On the eve of the trial that will rule on the merits of former president Lula’s habeas corpus request, the floors of the Federal Supreme Court (STF) became a stage for rival petitions to be put forward, which, in turn, triggered demonstrations set to take place on Tuesday (the 3rd) and Wednesday (the 4th).
On Monday, prosecutors, attorney generals and judges handed the Supreme Court a document with the signatures of more than 5,000 colleagues. They requested that the justices not revisit the court’s 2016 ruling that made it legal to begin serving sentences following a second-instance conviction.
On the other hand, criminal lawyers and public defenders decided to position themselves against arrests following second-instance convictions, gathering 3,600 signatures.

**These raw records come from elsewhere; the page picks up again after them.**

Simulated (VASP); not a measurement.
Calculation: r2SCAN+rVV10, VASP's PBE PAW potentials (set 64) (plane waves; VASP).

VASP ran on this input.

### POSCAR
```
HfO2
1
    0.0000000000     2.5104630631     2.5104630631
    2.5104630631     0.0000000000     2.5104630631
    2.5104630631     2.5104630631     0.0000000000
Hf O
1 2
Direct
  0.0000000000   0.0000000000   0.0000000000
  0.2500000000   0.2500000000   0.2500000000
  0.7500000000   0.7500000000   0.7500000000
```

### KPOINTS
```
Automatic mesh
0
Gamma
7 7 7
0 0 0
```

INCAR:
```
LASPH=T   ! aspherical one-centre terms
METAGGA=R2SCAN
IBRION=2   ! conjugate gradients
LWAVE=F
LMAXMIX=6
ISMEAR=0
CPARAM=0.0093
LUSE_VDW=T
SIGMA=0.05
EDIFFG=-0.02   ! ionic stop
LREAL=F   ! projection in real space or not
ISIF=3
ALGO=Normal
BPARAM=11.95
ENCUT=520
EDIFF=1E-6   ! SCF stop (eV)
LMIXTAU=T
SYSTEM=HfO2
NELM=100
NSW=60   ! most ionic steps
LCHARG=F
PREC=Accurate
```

Federal Supreme Court, in Brasília
The disputes arose two days prior to the session that will determine the merits of former president Lula’s habeas corpus request and is scheduled to take place on Wednesday. The discussion surrounding the execution of second-instance prison sentences is central to the habeas corpus debate: the former president’s attorneys are trying to keep him from serving his sentence following the 4th Federal Regional Court’s conviction.
The backdrop to the session that will appraise Lula’s habeas corpus request is a 2016 Supreme Court ruling that found that defendants who are convicted in a second-instance ruling shall begin serving their sentences.
However, some justices have granted habeas corpus warrants contrary to the 2016 majority ruling.
This legal ambiguity has strengthened the view that the court is divided and should therefore reassess where it stands on the matter.
The debate that will determine whether or not former president Lula should begin serving his sentence will also spark protests throughout the country.